If you’re someone who sees the value in professional development, you already know that there are a lot of ways to go about it. Degrees, certificates, seminars, self study, mentoring, and coaching, among others. Group coursework tends to offer the most value for knowledge transfer, like how to deliver an effective presentation.
When it comes to changing internal behavior, like how to feel more confident as a presenter, coaching or mentoring probably present better options. Those one-to-one formats offer the benefit of being tailored to individual needs, making them particularly strategic, efficient, and impactful. But, they also have limitations. Mentoring relies on the availability, willingness, and subject matter expertise of mentors. And coaching can be expensive and unscalable.

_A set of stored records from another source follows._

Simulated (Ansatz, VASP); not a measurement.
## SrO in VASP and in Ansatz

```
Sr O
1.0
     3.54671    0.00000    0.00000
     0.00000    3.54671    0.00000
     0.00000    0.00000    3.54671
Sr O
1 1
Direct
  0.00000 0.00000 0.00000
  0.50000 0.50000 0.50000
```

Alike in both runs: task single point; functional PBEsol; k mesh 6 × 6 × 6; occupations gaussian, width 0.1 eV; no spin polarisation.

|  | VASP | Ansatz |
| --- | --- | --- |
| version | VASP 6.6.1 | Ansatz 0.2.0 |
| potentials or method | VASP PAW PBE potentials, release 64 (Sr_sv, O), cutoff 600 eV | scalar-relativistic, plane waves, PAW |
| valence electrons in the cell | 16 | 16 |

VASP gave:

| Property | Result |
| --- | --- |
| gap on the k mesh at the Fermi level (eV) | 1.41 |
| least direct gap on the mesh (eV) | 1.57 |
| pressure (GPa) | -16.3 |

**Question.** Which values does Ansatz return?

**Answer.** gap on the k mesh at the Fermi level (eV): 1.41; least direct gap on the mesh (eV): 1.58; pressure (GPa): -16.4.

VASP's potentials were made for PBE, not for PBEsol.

This is where group coaching comes in.
Combining the content richness of instructional learning with the individualized attention of coaching and mentoring, group coaching offers some unique benefits. The one-to-many model means less cost per person and the pre-designed format can be easily replicated.
But group coaching is more than an economic alternative to individual coaching. It can offer experiential learning in which participants grow from observing each other.
You know how it’s easier to spot problems and solutions when they’re about someone else? In a group coaching context, participants are given the opportunity to follow each others’ journeys of self reflection, discovery, and change. The collective wisdom of the group provides value in itself. Seeing other participants take risks, share struggles, and reach insights provides a layer of learning that doesn’t happen in one-to-one coaching.
Group coaching members also learn from watching the coach interact with fellow participants. The most important skills we as coaches offer are not only universally relevant, they are in areas where we all can improve: presence, listening, and asking questions.
Just as working individually with a coach can span leadership, career, business, or life coaching, there are variations of group coaching.
Program
It’s common for members of a program to join together in learning events. Integrating a coaching approach into such events provides an opportunity to resonate with adult learning styles and offer meta learning that can be applied in other areas of the participants’ work or personal lives.
Team
Small groups of people united by a shared goals, teams can be vertical, like a department, or horizontal, like an executive team. Team coaching varies from other types of group coaching in that, in additional to individual growth, it’s focused on the team unit and how it functions. Effective team development relies on the growth of each member and their interaction.
Community
Similar to a program, participants in a community are joined by common attributes or purpose. This makes group coaching a good fit because members are already part of a shared experience. That commonality makes it easier to identify relevant topics and establish a space that invites vulnerability. Next month I’m hosting a group coaching event for the Thea by Thrive℠ community. We’ll use an experiential learning model in which we’ll examine tools, coach someone’s challenges related to using them, and then debrief what we noticed in that exercise.
Public
If you are pursuing professional or personal development on your own, group coaching may still be an option. Look for learning opportunities that include this approach, and ask questions to understand and evaluate it. As I’ve shared before, “coaching” can serve as a catch-all for behaviors that are actually consulting, teaching, or mentoring.
Group coaching is a useful tool for any professional development toolbox. In addition to its scalability and unique learning opportunities, it offers a novel construct. It provides a reason to gather, connect, and share for mutual and collective benefit.